When you think of great golf swings from the past and present time, Steve Elkington’s golf swing instantly comes to mind. His playing career has included a PGA championship, two Players Championships and more than 50 weeks inside the top-10 world golf rankings. This article will examine not only key moves you can take from Elk’s swing but learning to take your swing to the golf course.

As opposed to looking at a swing frame by frame at key positions, viewing a swing at normal speed can be just as beneficial. This can give students a look at the sequence of the swing as one dynamic motion. Research also suggests learning a motion as one movement as opposed to part-training (stopping the swing at certain points) will enhancing learning.

When viewed at full speed, the simplicity of Elk’s swing is made clear. There is minimal motion as he gets more out of less. This swing pattern can correlate to a conversation he once had with five-time British Open winner Peter Thomson.

When asking Thomson keys to his golf swing and it’s longevity, Thomson explained to Elk, “You have to have great hands and arms.” Thomson further elaborated on the arms and body relationship. “The older you get, you can’t move your body as well, but you can learn to swing your arms well.”

So what’s the best way to get the feel of this motion? Try practicing hitting drivers off your knees. This drill forces your upper body to coil in the proper direction and maintain your spine angle. If you have excess movement, tilt, or sway while doing this drill you will likely miss the ball. For more detail on this drill, read my Driver off the knees article.

Another key move you can take from Elk is in the set-up position. Note the structure of the trail arm. The arm is bent and tucked below his lead arm as well as his trail shoulder below the lead shoulder – he has angle in his trail wrist, a fixed impact position.

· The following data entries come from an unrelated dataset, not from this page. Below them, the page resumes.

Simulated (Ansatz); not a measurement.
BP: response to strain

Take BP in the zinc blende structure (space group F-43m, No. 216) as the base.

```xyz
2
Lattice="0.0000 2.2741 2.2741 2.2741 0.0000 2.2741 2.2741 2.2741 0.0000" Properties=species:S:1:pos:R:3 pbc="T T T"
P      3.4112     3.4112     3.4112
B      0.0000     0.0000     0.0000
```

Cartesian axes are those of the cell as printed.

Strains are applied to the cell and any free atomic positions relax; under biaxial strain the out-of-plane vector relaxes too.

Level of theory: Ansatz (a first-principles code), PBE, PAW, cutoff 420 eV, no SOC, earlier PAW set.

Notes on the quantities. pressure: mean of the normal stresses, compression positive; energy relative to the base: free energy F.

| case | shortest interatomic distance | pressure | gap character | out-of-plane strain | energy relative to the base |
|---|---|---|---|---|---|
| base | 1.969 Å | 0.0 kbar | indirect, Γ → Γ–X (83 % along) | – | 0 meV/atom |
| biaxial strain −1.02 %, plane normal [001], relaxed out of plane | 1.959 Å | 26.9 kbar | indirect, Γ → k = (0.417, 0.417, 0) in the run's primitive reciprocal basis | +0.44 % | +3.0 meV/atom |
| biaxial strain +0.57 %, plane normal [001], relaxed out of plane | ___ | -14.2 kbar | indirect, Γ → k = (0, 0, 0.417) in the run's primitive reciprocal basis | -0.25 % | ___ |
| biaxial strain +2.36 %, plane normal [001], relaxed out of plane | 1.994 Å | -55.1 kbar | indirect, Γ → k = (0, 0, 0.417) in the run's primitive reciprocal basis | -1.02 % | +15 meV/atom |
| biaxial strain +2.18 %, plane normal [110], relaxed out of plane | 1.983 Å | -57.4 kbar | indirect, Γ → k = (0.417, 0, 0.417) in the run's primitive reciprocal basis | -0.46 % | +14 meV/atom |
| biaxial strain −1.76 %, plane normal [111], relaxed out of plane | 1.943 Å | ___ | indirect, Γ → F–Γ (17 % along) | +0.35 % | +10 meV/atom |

This position makes impact easier to find. From this position, Elk can use his right arm as a pushing motion though the ball.

A golf swing can look pretty, but it is of no use if you can’t perform when it matters, on the golf course. When Elk is playing his best, he never loses feel or awareness to the shaft or the clubface throughout the swing. This is critical to performing on the golf course. Using this awareness and a simple thought on the golf course will promote hitting shots on the course, rather than playing swing.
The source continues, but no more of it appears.